Please note some of these flags are now on by option … sorry I havent checked, still worth bringing them to attention I think.

For standard java applications which do lots of GC with mainly short lived objects, I would recommend try the G1 collector … for market data I found it much better than concurrent mark sweep. I will blog about that another time … spent weeks tuning poorly designed apps (advice don’t bother buy Zing).

Note each Java upgrade brings new options and tweaks existing performance, sometimes up, sometimes down, so re-benchmark each Java upgrade.

Treat micro benchmarks with care, discuss the Generics benchmark and explain how on PC was different to Linux

Avoid BiasedLocks … they incur regular millisecond latency in systems I have tested

JVM Args for Recording Jitter (JIT/GC)

-XX:+ 
PrintCompilation
-XX:+
CITime  
-XX:+
UnlockDiagnosticVMOptions
-XX:+
PrintInlining
-XX:+
LogCompilation
-verbose:
gc
-XX:+
PrintGCTimeStamps
-XX:+
PrintGCDetails

Rather than regurgitate what I previously googled on understanding output from PrintCompilation :- http://blog.joda.org/2011/08/printcompilation-jvm-flag.html

For ultra low latency you want no GC and no JIT, so in SMT I preallocate pools and run warmup code then invoke System.gc(). I take note of the last compilation entry then while re-running controlled bench test look for new JIT output (generally recompilation). When this occurs I go back to the warmup code and find out why the warmup code had to be recompiled. This generally comes down to either the code not being warmed up, or the routine was too complicated for the compiler. Either add further warmup code or simplify the routine. Adding final everywhere really helps.

Writing warmup code is a pain, and I am gutted the java.lang.Compiler.disable() method is not implemented (or at least it wasn’t in Open JDK1.6 … empty method doh!). Ideally I would invoke this when application is warm and have no recompilation due to the compiler thinking it can make further optimisations. 

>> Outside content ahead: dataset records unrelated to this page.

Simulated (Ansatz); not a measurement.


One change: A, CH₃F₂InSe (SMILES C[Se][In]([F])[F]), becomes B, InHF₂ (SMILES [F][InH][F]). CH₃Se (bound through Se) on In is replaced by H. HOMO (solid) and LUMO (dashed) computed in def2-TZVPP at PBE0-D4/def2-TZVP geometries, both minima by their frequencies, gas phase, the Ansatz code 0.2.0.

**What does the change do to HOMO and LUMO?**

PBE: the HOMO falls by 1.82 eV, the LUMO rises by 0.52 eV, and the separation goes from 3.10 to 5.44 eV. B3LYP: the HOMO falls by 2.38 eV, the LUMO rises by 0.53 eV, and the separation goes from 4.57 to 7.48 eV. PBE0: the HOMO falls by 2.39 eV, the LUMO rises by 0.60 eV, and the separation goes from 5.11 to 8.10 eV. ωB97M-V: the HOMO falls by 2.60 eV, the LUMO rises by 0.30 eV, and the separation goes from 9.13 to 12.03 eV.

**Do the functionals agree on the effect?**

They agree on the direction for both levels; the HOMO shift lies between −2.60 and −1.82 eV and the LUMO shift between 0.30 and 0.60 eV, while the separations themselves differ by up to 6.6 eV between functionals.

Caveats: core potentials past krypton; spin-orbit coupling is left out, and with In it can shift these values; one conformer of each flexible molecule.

Java can recompile and recompile this only happens in my experience when method is too complex. Ofcause if a recompilation is due because java inlined a non final method and the optimisation was premature then the code needs to be corrected. What I want to avoid recompilation optimisations from edge cases that infrequently go into code branches.

Note you cannot guarantee no GC and no JIT under any situation in a complex system. What you can do is guarantee no JIT/GC for KEY specified scenarios that the business demand. If a trading system does 10 million trades a day, I would set a goal of no GC/JIT under NORMAL conditions with 30 million trades then check performance upto 100 million to see at which point jitter occurs. If for example the exchange disconnect you during the day, and that kicks in a few milliseconds of JIT its not important. You don’t need pool every object … just the key ones that cause GC. More on that in future blog on SuperPools.

I remember speaking to Gil Tene from Azul, while working at Morgan Stanley and really tried to get across how much more JIT is of a pain than GC. Some exciting developments seem to have been made with Zing and I would have been very interested in benchtesting that … alas I just don’t have time at present. Very impressed with Azul and Gil and how they respond to queries and enhance their product ….. so much better than Sun/Oracle were with Java.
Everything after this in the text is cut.